At a recent Linux event a top Microsoft exec in charge of platform strategy was recorded as saying that Microsoft would not be releasing a version of MS Office for Linux. This of course solicited the standard response from the FOSS community that we don’t need Microsoft to make a top-notch productivity suite and that we’re better off without them. I’m not so sure about that, but I have a different beef with the comment. As usual, a quote is illustrative

Microsoft is 100 percent focused on Windows: We have invested billions of dollars in it. We have created Office for the Mac but–and I thought I had been clear on this already when I said ‘No’–we have no plans at this time to build Office on Linux

Seems like the standard line you would expect from a platform strategist, it being strategic and all.

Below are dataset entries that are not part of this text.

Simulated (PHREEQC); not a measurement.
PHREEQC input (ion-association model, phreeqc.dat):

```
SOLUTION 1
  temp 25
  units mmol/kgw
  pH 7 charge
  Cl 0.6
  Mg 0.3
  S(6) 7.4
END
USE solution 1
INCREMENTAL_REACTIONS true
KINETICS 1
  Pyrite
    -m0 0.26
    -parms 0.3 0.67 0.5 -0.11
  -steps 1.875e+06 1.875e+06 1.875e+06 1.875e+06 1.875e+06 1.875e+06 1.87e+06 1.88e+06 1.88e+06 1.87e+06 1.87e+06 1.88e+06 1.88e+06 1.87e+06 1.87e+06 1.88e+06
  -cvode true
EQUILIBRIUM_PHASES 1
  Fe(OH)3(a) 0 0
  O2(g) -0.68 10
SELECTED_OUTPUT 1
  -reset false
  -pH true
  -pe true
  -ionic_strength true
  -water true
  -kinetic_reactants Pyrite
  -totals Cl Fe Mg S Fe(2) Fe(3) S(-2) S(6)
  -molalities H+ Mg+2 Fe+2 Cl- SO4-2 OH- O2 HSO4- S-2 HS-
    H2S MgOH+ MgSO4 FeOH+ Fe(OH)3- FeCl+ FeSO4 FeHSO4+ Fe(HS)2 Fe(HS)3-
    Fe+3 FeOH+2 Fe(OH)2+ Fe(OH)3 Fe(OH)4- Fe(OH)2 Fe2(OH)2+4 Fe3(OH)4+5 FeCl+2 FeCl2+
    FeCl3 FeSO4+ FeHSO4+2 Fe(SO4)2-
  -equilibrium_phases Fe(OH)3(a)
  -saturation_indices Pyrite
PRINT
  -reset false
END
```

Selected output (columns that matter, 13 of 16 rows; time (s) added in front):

The problem is that Microsoft is a known monopolist. There is no legal question about that, and thus is held to a higher standard under out antitrust laws. One of those standards is that it cannot use its monopoly status to maintain its monopoly. Under US law its not bad to be a monoploy, only bad to act like a monoploy. When Microsoft turns down an opportunity to expand the MS Office install base into the Linux world because it wants to shore up support for Windows, that is using its monoploy power to sustain an existing monopoly. No reasonable industry competitor should turn down an opportunity to expand into a growing market, and our laws are in place to ensure that the improper incentives of industry consolidation and predatory pricing don’t get in the way of serving consumers and fostering competition. The only remaining question for me is whether the Federal Trade Commission or the DOJ will actually enforce the law?